“The 2015 Tinto Gonçalves Faria is a Baga sourced from 70-year-old vines and aged for 20 months in old 2,500-liter fuders. It comes in at 11.5% alcohol. This is simply gorgeous. It is elegant, with fine mid-palate finesse, vivid flavors and a bright, crisp feel typical of Baga. There is nothing jammy here, just precision, finesse and focus. When I first saw this, I was told the SRP was only $35 (implying that it might be available on the street for even less), at which point I was getting seriously excited, given its quality/price ratio, small production level and the potential for further improvement in the cellar. Even now, it’s still worth a fair bit of excitement just for the quality—if you like elegance and acidity, of course. The ripe tannins make this very approachable now, but it should age beautifully. The way this comes together makes it seem very Burgundian, even a bit Pinot Noir-ish in a cool climate way. Its texture is pure velvet and it finishes filled with unusual flavor for Baga. This is a classic 2015. You can probably dive in fairly young—unlike some of the powerhouses here—but it will age very well, too. There were just 3,365 bottles produced. Drink: 2019-2045. 95 points
This is Dirk Niepoort’s Bairrada property, and these wines may well be my favorites of all of his table wines these days. Check out the scores. I have waffled a bit, admittedly, with the use of some “+” signs because young, powerful Baga is often hard to read when very young and at a very early stage. The power and acidity always suggests a long life ahead and the potential for improvement. It is fair to say that they pretty much were all brilliant, with significant potential for improvement in the cellar. They will grow old with you, including the whites.

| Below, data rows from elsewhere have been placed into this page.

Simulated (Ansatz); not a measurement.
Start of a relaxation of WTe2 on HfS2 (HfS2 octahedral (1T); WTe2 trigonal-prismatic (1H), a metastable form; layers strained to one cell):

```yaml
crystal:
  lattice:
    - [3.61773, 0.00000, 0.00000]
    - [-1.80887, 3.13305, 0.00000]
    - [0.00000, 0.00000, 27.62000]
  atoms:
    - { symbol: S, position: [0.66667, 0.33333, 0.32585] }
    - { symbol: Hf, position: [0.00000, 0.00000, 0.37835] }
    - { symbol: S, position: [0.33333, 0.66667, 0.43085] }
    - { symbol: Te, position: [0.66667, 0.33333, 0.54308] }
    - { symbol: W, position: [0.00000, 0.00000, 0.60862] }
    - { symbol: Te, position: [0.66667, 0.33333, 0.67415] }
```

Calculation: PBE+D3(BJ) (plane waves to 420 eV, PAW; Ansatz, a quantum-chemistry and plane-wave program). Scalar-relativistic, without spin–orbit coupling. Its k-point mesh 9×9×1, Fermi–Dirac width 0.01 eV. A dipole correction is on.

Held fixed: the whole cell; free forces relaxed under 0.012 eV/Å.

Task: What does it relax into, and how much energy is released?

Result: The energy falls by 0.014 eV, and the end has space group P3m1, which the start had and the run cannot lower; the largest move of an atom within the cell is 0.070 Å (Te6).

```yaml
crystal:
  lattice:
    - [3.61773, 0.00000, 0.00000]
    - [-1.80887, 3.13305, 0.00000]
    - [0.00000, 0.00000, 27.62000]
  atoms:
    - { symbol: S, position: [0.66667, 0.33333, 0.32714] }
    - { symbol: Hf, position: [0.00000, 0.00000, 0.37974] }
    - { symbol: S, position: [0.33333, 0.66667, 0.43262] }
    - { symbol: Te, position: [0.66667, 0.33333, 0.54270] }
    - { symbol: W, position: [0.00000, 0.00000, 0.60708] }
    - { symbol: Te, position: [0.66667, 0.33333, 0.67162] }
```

Speaking of aging, I have indicated on some notes a couple that are accessible fairly young, like the Lagar. When you get to the powerhouses, though, even if I suggest you MIGHT be able to dive in around 2022, you should know that big Bagas (like the Alagoa and Poeirinho) really require cellar time. For many such wines—we’ll see where we are—they will likely show better around ten years from vintage date. Then, check in again. I’ve come across some 2001s of late that were just right around age 15. So, those are wines for people with cellars. It is also fair to say that 2015 is a very fine vintage for them—and for Niepoort in general. Over the next couple of decades or more, they will be firing on all burners.
Finally, have your expectations in order. These are not big, fleshy wines with lots of sweetness and sex appeal. They are crisp and elegant, with a cool-climate demeanor. Don’t drink them too warm.”